Tribune Staff Reporter

kvirgil@tribunemedia.net

PRIME Minister Perry Christie yesterday opened the 26th Inter-Sessional CARICOM meeting laying out several strong expectations of commitments from heads of government, chief among them a regional investment in development of human capital.

Mr Christie said it was important to direct major focus on youth empowerment. This comes as The Bahamas battles high youth unemployment that as of November 2014, was 31 per cent for those aged between 15 and 24.

The heads of government will also focus on the move by America to soften an embargo on Cuba announced in December.

Other objectives included an emphasis on energy reform and the domestic economy. The meeting, at the Melia Nassau Beach Resort, saw heads of government of various countries in the region gather for two days of discussion that end today.

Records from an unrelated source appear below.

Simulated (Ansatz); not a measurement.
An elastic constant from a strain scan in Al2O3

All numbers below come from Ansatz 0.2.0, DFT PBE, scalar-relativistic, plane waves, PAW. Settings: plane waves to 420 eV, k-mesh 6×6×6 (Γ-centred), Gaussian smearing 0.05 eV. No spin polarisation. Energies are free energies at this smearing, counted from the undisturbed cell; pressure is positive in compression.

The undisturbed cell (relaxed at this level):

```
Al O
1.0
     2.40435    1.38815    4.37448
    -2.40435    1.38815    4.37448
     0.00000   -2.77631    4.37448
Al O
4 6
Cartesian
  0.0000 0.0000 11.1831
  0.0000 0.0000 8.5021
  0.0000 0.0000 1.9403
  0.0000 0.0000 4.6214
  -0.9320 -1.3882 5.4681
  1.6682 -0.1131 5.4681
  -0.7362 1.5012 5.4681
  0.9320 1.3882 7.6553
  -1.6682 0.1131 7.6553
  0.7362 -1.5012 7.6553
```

“In CARICOM’s ongoing energy talks with the US,” Mr Christie said, “practical areas that the region should negotiate with the US on include the issue of funding without conditionality, the facilitation of the export of liquefied natural gas (LNG) and holding our traditional partner to the stated commitments outlined in the Caribbean Energy Security Initiative of the United States.

“We are acutely conscious of the fact that the energy sector has direct and profound implications for economic development. Most of the Caribbean is non-industrialised and heavily dependent on tourism. Energy costs have a direct affect on pricing and this can affect competitiveness as it relates to the Caribbean’s niche in global tourism.”

Regarding the domestic economy, Mr Christie said the volume of food imports is a challenge for many CARICOM nations. He pointed to the Bahamas Agriculture and Marine Science Institute (BAMSI) as the government’s commitment to food security. The Bahamas spends around $1 billion in food imports yearly.

“The Bahamas imports almost everything that we eat, a situation that is common in many CARICOM nations,” Mr Christie said. “Our annual food import bill is approximately US$1 billion. My government has decided that it is time that we grow what we can and only buy what we must.

“BAMSI is a $20m investment. It will become the tool to demonstrate that we can substantially cut into our huge food import bill. Over the next two years, it is envisioned that we will reduce food import by 20 per cent in as many as 30 imported crops and, in time, through our value added strategy, improve that percentage incrementally.”

Foreign Affairs and Immigration Minister Fred Mitchell told reporters following the opening session of CARICOM that the recent change of attitude to Cuba by the United States has raised questions of economic implications.

“(This) is a significant matter for the region that has obvious economic implications in the sense that there will be a kind of forbidden fruit impact in the first few years of any open relationship with the United States,” Mr Mitchell said.

“So it behooves the region to act in a manner that is strategic. This is what the Prime Minister meant (when he said) that we need to start speaking with Cuba on the synergies that can operate between ourselves and Cuba out of necessity and ensuring that our economies don’t suffer adverse impacts.

“In fact the pie grows bigger by having a larger market. That’s the thought and we should take this opportunity as they are still working out the modalities of their relationship to ensure that our own relationship with Cuba is shored up and the Cubans are happy for that as well.”

Under the new measures, the US plans to reopen its embassy in Havana and significantly ease restrictions on travel and commerce within the next several weeks and months. The New York Times reported that while the embargo against Cuba remains in place, President Obama has called for “serious debate about lifting it.”